Information system survivability can be modeled as the computational complexity levels faced by administrators and intruders in a race to gain control of the system. This complexity view of information system survivability (assurance) provides us with a way to quantitatively measure a system's survivability and to analyze the effectiveness of protective, monitoring, and reactive measures.

     Conceptually, the intrinsic complexity to gain the control of a system or a subsystem is defined as the irreducible computational complexity faced by one with the full knowledge of the system. These are the minimal steps that one has to take before the control is granted. Relative complexity is the ratio of the complexity faced by intruders vs. the complexity faced by administers. Relative complexity depends upon secret information known to administrators but supposedly unknown to intruders, for example, a password or an encryption key.

     The fundamental and stable properties of an information system should be protected by using high intrinsic complexity. This is the only way to protect against inside-attackers who account for a significant percentage of serious intrusions. A great example of a critical information system protected by the principle of intrinsic complexity is the US Constitution. The numbers of steps that have to be taken to make any change to the constitution is enormous. There is no short cut to change the Constitution, no matter who you are and what you know. An Internet example is the change of Internet protocols through the mechanism of the IETF. The process of change is such that no single company or government can manipulate the protocols to its own benefit secretively.

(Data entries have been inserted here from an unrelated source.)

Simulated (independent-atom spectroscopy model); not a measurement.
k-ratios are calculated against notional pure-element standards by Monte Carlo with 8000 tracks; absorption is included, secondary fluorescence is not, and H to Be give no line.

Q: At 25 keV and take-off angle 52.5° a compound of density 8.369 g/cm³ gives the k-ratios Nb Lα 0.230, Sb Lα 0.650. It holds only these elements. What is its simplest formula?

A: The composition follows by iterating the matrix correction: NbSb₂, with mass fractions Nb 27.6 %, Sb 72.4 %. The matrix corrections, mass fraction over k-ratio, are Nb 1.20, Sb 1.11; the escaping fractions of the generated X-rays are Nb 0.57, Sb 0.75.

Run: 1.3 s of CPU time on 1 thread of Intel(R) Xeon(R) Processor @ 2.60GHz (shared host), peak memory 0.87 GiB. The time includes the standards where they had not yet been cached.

     Intrinsic complexity protection is robust but inflexible. For system properties that we want to be able to change quickly, we must rely on relative complexity. Relative complexity relies on the administrator of a system having some knowledge, product, or physical characteristic that must be discovered or replicated by the adversary in order to have an equal ability to manage change. Traditionally, these secrets have been developed to short-circuit the ability to manage complexity for the specific purpose of defeating an adversary.

     In information systems, passwords give the owner of the password the ability to produce one-way hash values with very few steps (low complexity). For an adversary without the password, the hash can only be generated with a large amount of complexity (as in an exhaustive search of the key space). In general, a system's relative complexity degrades quickly over time if it remains static. Since most traditional security mechanisms rely on relative complexity to prevent the adversary from breaching security, it can be said that security also degrades quickly over time if the protection mechanism remains static over time.

2.0 Standardization and Survivability

     As Paul Strassman mused in the 94 keynote speech at the Software Technology Conference, "US computer networks might have been resilient to sabotage [to date], because the networks are chaotic." The many diverse, incompatible and rapidly evolving systems accidentally created a high degree of intrinsic complexity that resists large scale intrusion. Of course, they also created great difficulty for system development and maintenance.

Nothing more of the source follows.